There are a lot of ways to detect the technical trends in the industry. My friends who work (or have worked) at IDC, Gartner, and the like will cringe when I say: “The auto-rickshaws in India serve as a very helpful pointer as well.” I clicked a photograph (see inset above) while waiting in traffic, and it reminded me of some of my sessions at VMworld last August.
“Clearly, at the heart of everything we do at VMware is Networking, NSX… what vSphere was for the first 20 years, NSX will be for the next decade or two,” said Pat Gelsinger, giving all of us network automation geeks a high. Here are a few things that stood out:
- Pulse IoT: VMware is clearly pushing into IoT. A theme was cloud to edge – IoT, which confirms that the trend of edge/fog computing is alive and kicking. NSX(-T) is used in Pulse to ensure that policy definitions will be seamless for those with enterprise networking background.

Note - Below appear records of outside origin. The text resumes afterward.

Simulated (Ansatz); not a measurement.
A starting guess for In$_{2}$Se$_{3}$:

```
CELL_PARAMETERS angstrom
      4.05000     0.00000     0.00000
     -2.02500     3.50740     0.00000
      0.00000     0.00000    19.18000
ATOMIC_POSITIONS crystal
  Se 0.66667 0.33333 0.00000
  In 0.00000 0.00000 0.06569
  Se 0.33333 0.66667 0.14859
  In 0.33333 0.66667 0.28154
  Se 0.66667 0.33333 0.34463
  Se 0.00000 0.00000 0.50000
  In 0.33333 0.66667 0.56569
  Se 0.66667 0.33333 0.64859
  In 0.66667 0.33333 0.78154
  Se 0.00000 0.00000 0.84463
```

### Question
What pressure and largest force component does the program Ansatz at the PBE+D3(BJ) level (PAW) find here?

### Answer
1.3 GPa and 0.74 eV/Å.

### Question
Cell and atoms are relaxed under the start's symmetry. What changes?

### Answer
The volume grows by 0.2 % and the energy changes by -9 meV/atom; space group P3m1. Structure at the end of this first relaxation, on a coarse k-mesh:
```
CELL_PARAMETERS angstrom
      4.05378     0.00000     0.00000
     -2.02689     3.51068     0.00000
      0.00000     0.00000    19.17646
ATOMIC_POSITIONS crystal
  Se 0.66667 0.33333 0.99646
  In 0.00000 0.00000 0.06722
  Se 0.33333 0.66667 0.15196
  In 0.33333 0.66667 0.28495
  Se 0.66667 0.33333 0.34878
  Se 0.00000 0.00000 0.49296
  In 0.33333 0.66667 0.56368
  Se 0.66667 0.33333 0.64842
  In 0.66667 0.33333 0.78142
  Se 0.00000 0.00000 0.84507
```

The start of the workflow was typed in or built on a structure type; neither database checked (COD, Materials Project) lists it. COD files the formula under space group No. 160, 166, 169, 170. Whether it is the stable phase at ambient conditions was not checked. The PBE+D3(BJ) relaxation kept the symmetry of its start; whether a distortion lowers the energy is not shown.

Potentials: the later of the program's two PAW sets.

- Pivotal Container Service (PKS): What virtualization was a decade ago, containerization will be in the next two. Using BOSH, Cloud Foundry will be able to provide a uniform lifecycle-management process for container instances across clouds. NSX is again an underlying function which ensures a common strategy toward enterprise networking across all VMware partnerships. The vRealize Suite is also included so that VMware product knowledge and network automation development can be used by the enterprise IT teams here. With DevOps going from a new kid on the block to the theme for CIOs, PKS is sure to have a lot of traction in the lifecycle management community.
- VMware Cloud Foundation (VCF) (Second Life): Given the recent announcement of Azure Stack, this area will be interesting. AWS CEO Andy Jassy was onstage and highlighted the joint strategy. Although Azure and Google cloud were also mentioned in this announcement, Google got more mention in PKS with Google’s Sam Ramji onstage. Azure, as usual, was an afterthought, seeming like a tick in the checkbox.
- AppDefense: This seems to take the security use case of microsegmentation a step further. The platform monitors behavior and records the ‘known good’ activity. It can trigger everything from killing a process and blocking traffic to inserting an external virtual firewall on any unexpected activity. Integration of NSX Service Composer with AppDefense gives rise to numerous security automation use cases. With PKS and AppDefense, VMware’s container networking story becomes more convincing.
- WaveFront: Building on its recent acquisition, VMware has announced it as a SaaS product that offers operational insights using data points. Functionalities in the demo seemed similar to analytics tools like Splunk.
Finally, one of the longest waiting lines in the sessions that I saw was for NSX on Cisco infrastructure. I will admit that most of the sessions I attended were around enterprise networking and automation – so there might have been longer lines in other sessions. But it did make me ponder on what is going to happen in the near future in the lifecycle management space.